It’s fair to say that Twitter has been undergoing turbulence these past few weeks.
Entrepreneur Elon Musk has paid £44 billion for a platform that’s been failing to grow past 300 million users globally for too many years.
First, there was talk about charging for verification and now there’s talk about charging for access to the whole platform. If that’s not enough as a barometer of the times early Twitter pioneer Stephen Fry has walked out on 12.5 million users.
Is it now time to talk about the public sector and Twitter? I think it probably is.
The argument for
Twitter is still a space where journalists hang out. It’s where you can find them.
Twitter is still good for breaking news. In a crisis, the platform does itsd best in the first five minutes and its worst five minutes later. Having a presence to correct misinformation in a crisis remains important.
Twitter still has some professional networks. There are corners of good practice still.
The argument against
Twitter at its worst is rancid. It damages the people you employ to monitor it.
Twitter’s best days of being a professional network are behind it. LinkedIn and Facebook groups fulfil the role 140 characters used to. We’ve swapped serendipity for security. This only follows a trend of fractured platforms and smaller spaces often semi-private like WhatsApp groups
Twitter’s charging for blue ticks at a stroke undermines the trust in established voices.

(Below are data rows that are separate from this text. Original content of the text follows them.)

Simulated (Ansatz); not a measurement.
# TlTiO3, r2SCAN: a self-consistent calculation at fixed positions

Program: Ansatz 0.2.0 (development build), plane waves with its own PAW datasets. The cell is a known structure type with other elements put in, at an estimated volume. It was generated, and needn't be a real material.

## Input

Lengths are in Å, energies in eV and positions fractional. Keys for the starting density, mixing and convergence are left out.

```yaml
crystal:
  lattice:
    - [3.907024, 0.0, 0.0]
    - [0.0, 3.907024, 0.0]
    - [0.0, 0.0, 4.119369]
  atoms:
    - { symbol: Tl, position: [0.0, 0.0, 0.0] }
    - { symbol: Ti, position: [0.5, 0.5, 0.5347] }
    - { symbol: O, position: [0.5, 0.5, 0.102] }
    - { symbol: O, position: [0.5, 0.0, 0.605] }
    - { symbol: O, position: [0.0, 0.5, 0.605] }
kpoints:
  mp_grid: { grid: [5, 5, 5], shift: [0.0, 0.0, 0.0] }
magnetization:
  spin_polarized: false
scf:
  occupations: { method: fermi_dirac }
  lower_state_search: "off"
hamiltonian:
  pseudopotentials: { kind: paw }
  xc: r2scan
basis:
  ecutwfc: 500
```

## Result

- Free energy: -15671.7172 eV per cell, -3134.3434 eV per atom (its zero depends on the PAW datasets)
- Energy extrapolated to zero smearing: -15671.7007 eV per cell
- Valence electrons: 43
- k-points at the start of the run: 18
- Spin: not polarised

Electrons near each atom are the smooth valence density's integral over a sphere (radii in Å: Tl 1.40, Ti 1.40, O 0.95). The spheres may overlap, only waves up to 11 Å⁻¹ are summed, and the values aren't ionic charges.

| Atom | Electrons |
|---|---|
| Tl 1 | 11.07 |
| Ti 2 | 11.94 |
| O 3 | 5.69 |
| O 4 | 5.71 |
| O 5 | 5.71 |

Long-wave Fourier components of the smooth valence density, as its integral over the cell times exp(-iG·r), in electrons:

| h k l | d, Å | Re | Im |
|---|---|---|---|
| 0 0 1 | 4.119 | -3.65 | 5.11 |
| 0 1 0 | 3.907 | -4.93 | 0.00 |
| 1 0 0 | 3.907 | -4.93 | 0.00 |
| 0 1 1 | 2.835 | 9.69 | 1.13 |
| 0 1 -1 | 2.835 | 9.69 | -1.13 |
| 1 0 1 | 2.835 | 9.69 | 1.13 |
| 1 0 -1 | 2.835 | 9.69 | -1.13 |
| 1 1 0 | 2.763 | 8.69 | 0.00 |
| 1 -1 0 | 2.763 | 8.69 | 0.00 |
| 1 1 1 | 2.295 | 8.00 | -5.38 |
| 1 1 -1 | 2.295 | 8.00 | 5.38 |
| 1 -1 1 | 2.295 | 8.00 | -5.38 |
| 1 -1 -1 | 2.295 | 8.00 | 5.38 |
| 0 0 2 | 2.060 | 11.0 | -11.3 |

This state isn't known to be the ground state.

Twitter feels like its a plaything for a spoilt billionaire. Every platform has a cut off point for free speech. With 4Chan it was anime child porn, with Facebook it was militant Islamic snuff videos with Twitter under new ownership its people who laugh at Elon Musk.
The bottom line
While the arguments for and against are perfectly valid the acid test comes down to your audience.
Are they still using it?
In the UK, Twitter is the 6th largest platform whose future is magnified by an unhealthy fascinating shown by journalists.
You are already unlikely to be reaching your audience directly through Twitter.
Is this something to worry about? For me, not really. The time to worry if you don’t check what you’re doing like a good navigator.
Once, Friends Reunited and MySpace felt like the future. Now they are nowhere. This week, Sam Bankman-Friend’s $15.6 billion crypto fortune was wiped out in 24-hours.
The pace of change then is unforgiving and constant.